By Rebecca Roberts
Today the UK Government published its draft Data Protection Bill (“Bill“), which will replace the Data Protection Act 1998 (“DPA“). The EU General Data Protection Regulation (“GDPR“), which comes into force in May 2018, empowers Member States to introduce their own national derogations from the GDPR in certain situations.
The current Bill utilises this power by supplementing the GDPR in places and importing a number of existing exemptions from the DPA. The Bill also provides more detail on the way in which the GDPR will be enforced in the UK (e.g. fines and enforcement) and incorporates the Law Enforcement Directive into domestic law.
The Bill is intended to come into force in May 2018 and will continue to apply post-Brexit. We set out some of the Bill’s key points below.
Crucially, the Bill ensures that under the GDPR, the UK will retain many of the exemptions and derogations which it enjoyed under the DPA. This will be welcomed by many UK businesses which might have been uncertain as to whether their processing activities would continue to be lawful under the GDPR.
While the rights of the data subject will be strengthened under the new legislation, the UK Government has been quick to reassure businesses that the Bill contains important exemptions and derogations which will allow businesses to continue to process personal data where necessary for legal or public interest reasons. Launching the Bill, Matt Hancock, Minister of State of Digital and Culture pledged that “[t]here are circumstances where the processing of data is vital for our economy, our democracy and to protect us against illegality. Today, as we publish the Data Protection Bill, I am offering assurances to both the public and private sector that we are protecting this important work.”
The exemptions contained within the Bill cover a wide range of areas, including legal professional privilege and social work and educational records. In particular, the Bill permits the processing of special categories of data (e.g. health or criminal conviction data) in the following situations:
- by journalists where necessary for freedom of expression and to expose wrongdoing
- by organisations such as museums and universities where necessary for scientific and historical research purposes
- by national anti-doping organisations to detect drug cheating in sport
- by financial services bodies which suspect terrorist financing or money laundering
- in relation to criminal conviction data, by employers where this is necessary to fulfil its obligations under employment law
- where necessary for the purpose of child protection
- where necessary to prevent and detect fraud
The Bill replicates many of the existing offences under the DPA and also introduces a new one: It will now be a criminal offence for a data processor or controller to alter its records with intent to prevent disclosure following a subject access request. The Information Commissioner has the power to bring proceedings in this regard.
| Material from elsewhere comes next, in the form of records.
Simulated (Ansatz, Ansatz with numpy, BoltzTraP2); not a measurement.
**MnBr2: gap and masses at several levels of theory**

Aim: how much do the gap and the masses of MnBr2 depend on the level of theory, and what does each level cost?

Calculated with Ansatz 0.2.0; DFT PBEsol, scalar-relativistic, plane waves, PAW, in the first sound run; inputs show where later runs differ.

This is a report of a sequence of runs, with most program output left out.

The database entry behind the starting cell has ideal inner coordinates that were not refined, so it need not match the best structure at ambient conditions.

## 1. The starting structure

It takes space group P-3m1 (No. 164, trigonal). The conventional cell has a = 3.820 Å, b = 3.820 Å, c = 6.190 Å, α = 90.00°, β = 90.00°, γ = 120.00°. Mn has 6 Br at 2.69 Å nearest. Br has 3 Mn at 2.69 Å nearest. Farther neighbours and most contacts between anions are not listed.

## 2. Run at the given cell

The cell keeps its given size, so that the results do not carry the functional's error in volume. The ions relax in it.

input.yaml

In line with the GDPR, the Information Commissioner may levy fines of up to £17 million or 4% of global turnover for the most serious data protection breaches.
Age of consent
Teenagers from the age of 13 may now consent to the processing of their personal data by information society services (“ISS“). This is the lowest age of consent permitted by the GDPR. Non-exhaustive examples of ISS include online sellers, ISPs and search engines.
To conclude, the Bill seeks to harmonise EU and UK data protection laws so far as is possible, whilst retaining the DPA exemptions which UK businesses have grown familiar with. The intended result is that UK businesses will not find their processing activities unduly hampered by new legislation, provided that the processing is carried out for a legitimate purpose. The derogations contained in the Bill will be welcomed by many organisations, which can now use these as a basis for planning their GDPR programmes.
The Bill will be debated at its second reading in the House of Lords on 10 October 2017.